The novel
1971 is a long time ago so I imagine there might be a fair few here who haven’t seen this incredible film. Directed superbly by Stanley Kubrick, it’s based on the 1962 novel by Anthony Burgess.
The perfection of Kubrick’s direction encompasses the circular nature of Alex’s journey from teenage ultraviolence, through a brutal prison system, to an avant garde psychological facility.
But when Alex returns home, around the half way point, the story turns in on itself and circles, event by event, back to the beginning.
I obtained a 1080p copy and re-watched it on a large screen to reacquaint myself, and it is as brutal and affecting as I recall.
The book is partially written in an argot called "Nadsat", from the Russian suffix that is equivalent to '-teen' in English. In the film it’s still very present, although Kubrick uses the context to make us immediately aware of what the argot means. EG, the film begins with a closeup of Alex, dressed in his night attire and with false eyelash. The camera pans out, slowly revealing his three ‘droogs’, comrades in crime. They’re drinking amphetamine-laced milk in the Korova Milk Bar.
Soon, Alex and his droogs set off as ‘hogs of the road’ in a stolen Durango 95, which to me looked a bit like a Lotus. And the horrific “ultraviolence” begins.
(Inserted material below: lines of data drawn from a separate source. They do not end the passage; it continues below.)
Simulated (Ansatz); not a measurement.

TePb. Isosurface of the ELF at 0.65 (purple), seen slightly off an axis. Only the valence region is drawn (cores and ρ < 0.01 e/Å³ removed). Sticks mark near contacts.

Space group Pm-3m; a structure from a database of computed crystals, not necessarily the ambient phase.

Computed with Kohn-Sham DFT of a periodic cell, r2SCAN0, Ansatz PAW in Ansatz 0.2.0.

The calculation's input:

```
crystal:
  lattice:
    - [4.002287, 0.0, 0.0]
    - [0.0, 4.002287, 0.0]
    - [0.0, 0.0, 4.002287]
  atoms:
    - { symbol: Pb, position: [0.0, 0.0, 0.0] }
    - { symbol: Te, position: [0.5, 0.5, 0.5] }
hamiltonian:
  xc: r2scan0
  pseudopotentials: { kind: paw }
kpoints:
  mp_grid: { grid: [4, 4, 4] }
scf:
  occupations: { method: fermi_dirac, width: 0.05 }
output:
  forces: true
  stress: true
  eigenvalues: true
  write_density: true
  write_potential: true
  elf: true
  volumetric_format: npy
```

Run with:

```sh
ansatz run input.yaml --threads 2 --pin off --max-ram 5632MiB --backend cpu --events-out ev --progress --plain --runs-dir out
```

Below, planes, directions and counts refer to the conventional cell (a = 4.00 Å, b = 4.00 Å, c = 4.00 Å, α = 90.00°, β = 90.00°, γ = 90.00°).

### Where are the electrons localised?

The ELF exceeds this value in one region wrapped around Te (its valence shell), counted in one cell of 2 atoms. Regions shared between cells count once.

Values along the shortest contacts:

The sound track is dominated by Beethoven, although it’s played on a Korg synthesiser to menacing, psychedelic effect. This ain’t no Beethoven I ever heard. According to Wikipedia, At the American publisher's insistence, Burgess allowed its editors to cut the redeeming final chapter from the US version, so that the tale would end on a darker note, with Alex becoming his old, ultraviolent self again – an ending which the publisher insisted would be "more realistic" and appealing to a US audience. The film adaptation, directed by Stanley Kubrick, is based on the American edition of the book, and is considered to be "badly flawed" by Burgess.
A screen grab from near the end of the film.
To watch this film again reminded me very much how avant garde the early 70s were. The brutalist architecture. Just look at the amazing fashion (shown in the screen grab). The pillar-box-red plastic fashion. His floral tie.
As in the later McDowell film “O Lucky Man” there is a strong theme of the underlying corruption of government and the police, and the repression of the Left. At the end, the writer character is ‘put away for the good of the public’.
I’m a novelist, and I think that Burgess himself, the author of A Clockwork Orange, might have thought he could incur the wrath of the right-wing Conservative government and be ‘put away’.
Notes:
He wrote in his autobiographical You've Had Your Time (1990), that in re-learning Russian at this time, he found inspiration for the Russian-based slang Nadsat that he created for A Clockwork Orange, going on to note, "I would resist to the limit any publisher's demand that a glossary be provided."